This fine Banko teapot is made by Masaki Tachi, a Master craftsman recognized by the Ministry of Economy, Trade and Industry of Japan. Masaki Tachi is known for his stylish shapes and forms and precise work decorating his teapots with a tobikanna pattern (jumping pattern).
This effect is created by holding the tip of a flexible metal tool against the side of the unfired pot (while the potter’s wheel is turning) and applying both pressure and the correct angle to the surface of the clay where the incised cuts are desired. Control is essential in achieving harmonious and pleasing effects – in the hands of a skilled potter such as Masaki Tachi the tobikanna effects are intricate and precise.
The incised tobikanna pattering juxtaposes a contrasting matte-finish to the smoothly-polished surfaces of the Banko clay. The teapot is medium brown in color and has bands of smooth and polished clay in between the areas of tokibanna.
Banko ware was first made in the early 1700’s in Yokkaichi City, Mie Prefecture. Banko teapots are made from an unglazed clay and they are similar to Tokoname teapots in their elegant style and size. Both Banko and Tokoname teawares feature light, mineral-rich, fine-grained clays which can be fashioned into elegant, lightweight, thin-walled teapots.
Banko clay is called Shidei or purple clay but Banko clay is not the same as the purple clay which is used in China to make Yixing teapots. The rich lustrous appearance of Banko is the result of the reduction firing method used in the kiln. A reduction kiln lacks oxygen, and it is this facet of the kiln that is responsible for turning the naturally yellow, iron-rich clay into a palette of rich earth colors that range from medium-brown to blackish-purple.

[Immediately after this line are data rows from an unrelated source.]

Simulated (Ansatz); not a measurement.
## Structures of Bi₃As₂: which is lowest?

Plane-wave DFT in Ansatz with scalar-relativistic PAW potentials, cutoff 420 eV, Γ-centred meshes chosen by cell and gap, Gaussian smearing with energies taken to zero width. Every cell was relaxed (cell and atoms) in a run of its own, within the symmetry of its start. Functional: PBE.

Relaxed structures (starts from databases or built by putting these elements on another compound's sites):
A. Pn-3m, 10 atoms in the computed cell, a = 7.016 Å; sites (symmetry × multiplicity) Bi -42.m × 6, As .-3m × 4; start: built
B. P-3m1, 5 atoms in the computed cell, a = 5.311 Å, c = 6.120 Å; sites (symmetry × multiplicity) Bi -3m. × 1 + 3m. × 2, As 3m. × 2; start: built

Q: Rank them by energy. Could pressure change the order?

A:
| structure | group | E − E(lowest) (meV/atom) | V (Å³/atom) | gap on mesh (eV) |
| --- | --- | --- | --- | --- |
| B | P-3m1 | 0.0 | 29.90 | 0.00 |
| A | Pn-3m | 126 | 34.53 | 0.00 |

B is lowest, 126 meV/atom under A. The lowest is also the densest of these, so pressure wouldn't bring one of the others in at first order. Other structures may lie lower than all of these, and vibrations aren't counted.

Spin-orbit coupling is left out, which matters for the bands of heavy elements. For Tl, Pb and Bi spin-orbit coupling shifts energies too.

Banko wares are simple yet sophisticated. Many teapots feature only the simplicity of form and shape and a smooth finish, allowing the skill of the potter to take center stage. Decorative elements are subtle and understated and add to, not distract from, the overall essence of the teapot.
This is a handmade item – slight variations in the painting, colors, tooling, patterning and kiln effects of Chinese and Japanese tea wares are to be expected. We have carefully photographed this item as best as possible – please be aware that different device screens can render colors and subtle tones slightly differently.